Virtual IP Addresses¶
pfSense® software enables the use of multiple IP addresses in conjunction with NAT or local services through Virtual IPs (VIPs).
There are four types of Virtual IP addresses available in pfSense: IP Alias, CARP, Proxy ARP, and Other. Each is useful in different situations. In most circumstances, pfSense software will need to answer ARP request for a VIP which means that IP Alias, Proxy ARP or CARP must be used. In situations where ARP is not required, such as when additional public IP addresses are routed by a service provider to the WAN IP address on the firewall, use Other type VIPs.
pfSense software will not respond to pings destined to Proxy ARP and Other type VIPs regardless of firewall rule configuration. With Proxy ARP and Other VIPs, NAT must be present on the firewall, forwarding traffic to an internal host for ping to function. See Network Address Translation for more information.
IP Alias¶
IP Aliases work like any other IP address on an interface, such as the actual interface IP address. They will respond to layer 2 (ARP) and can used as binding addresses by services on the firewall. They can also be used to handle multiple subnets on the same interface. pfSense software will respond to ping on an IP Alias, and services on the firewall that bind to all interfaces will also respond on IP Alias VIPs unless the VIP is used to forward those ports in to another device (e.g. 1:1 NAT).

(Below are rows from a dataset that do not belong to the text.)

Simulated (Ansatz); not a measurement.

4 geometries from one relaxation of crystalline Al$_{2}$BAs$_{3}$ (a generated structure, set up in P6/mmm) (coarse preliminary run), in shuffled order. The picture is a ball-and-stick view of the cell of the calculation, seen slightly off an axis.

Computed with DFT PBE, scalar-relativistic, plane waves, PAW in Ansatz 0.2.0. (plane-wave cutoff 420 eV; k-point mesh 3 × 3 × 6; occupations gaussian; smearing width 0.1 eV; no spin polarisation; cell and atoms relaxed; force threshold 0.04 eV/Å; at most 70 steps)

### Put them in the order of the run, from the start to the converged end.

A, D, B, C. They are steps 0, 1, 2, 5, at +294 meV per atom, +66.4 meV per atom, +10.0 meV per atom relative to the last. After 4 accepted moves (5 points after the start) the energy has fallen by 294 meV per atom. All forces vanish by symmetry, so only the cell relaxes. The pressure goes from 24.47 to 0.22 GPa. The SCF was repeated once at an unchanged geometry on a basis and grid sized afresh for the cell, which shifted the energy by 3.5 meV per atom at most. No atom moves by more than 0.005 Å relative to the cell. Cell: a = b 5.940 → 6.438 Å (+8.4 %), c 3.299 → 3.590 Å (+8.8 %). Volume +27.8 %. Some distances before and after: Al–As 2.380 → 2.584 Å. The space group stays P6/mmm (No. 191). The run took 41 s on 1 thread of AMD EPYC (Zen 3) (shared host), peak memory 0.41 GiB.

IP Alias VIPs can use Localhost as their interface to bind services using IP addresses from a block of routed addresses without specifically assigning the IP addresses to an interface. This is primarily useful in HA with CARP scenarios so that IP addresses do not need to be consumed by a CARP setup (one IP each per node, then the rest as CARP VIPs) when the subnet exists only inside the firewall (e.g. NAT or firewall services such as VPNs).
IP Aliases on their own do not synchronize to XMLRPC Configuration Synchronization peers because that would result in an IP address conflict. One exception to this is IP Alias VIPs using a CARP VIP “interface” for their interface. Those do not result in a conflict so they will synchronize. Another exception is IP Alias VIPs bound to Localhost as their interface. Because these are not active outside of the firewall itself, there is no chance of a conflict so they will also synchronize.
CARP¶
CARP VIPs are primarily used with High Availability redundant deployments utilizing CARP. CARP VIPs each have their own unique MAC address derived from their VHID, which can be useful even outside of a High Availability deployment.
See also
For information on using CARP VIPs, see High Availability.
CARP VIPs may also be used with a single firewall. This is typically done in cases where the pfSense deployment will eventually be converted into an HA cluster node, or when having a unique MAC address is a requirement. In rare cases a provider requires each unique IP address on a WAN segment to have a distinct MAC address, which CARP VIPs provide.
CARP VIPs and IP Alias VIPs can be combined in two ways:
To reduce the amount of CARP heartbeats by stacking IP Alias VIPs on CARP VIPs. See Using IP Aliases to Reduce Heartbeat Traffic.
To use CARP VIPs in multiple subnets on a single interface. See High Availability.
Proxy ARP¶
Proxy ARP VIPs function strictly at layer 2, providing ARP replies for the specified IP address or CIDR range of IP addresses. This allows pfSense software to accept traffic targeted at those addresses inside a shared subnet. For example, pfSense software can forward traffic sent to an additional address inside its WAN subnet according to its NAT configuration. The address or range of addresses are not assigned to any interface on pfSense, because they don’t need to be. This means no services on pfSense software itself can respond on these IP addresses.
Proxy ARP VIPs do not sync to XML-RPC Configuration Sync peers because doing so would cause an IP address conflict.
Other¶
Other type VIPs define additional IP addresses for use when ARP replies for the IP address are not required. The only function of adding an Other type VIP is making that address available in the NAT configuration drop-down selectors. This is convenient when the firewall has a public IP block routed to its WAN IP address, IP Alias, or a CARP VIP.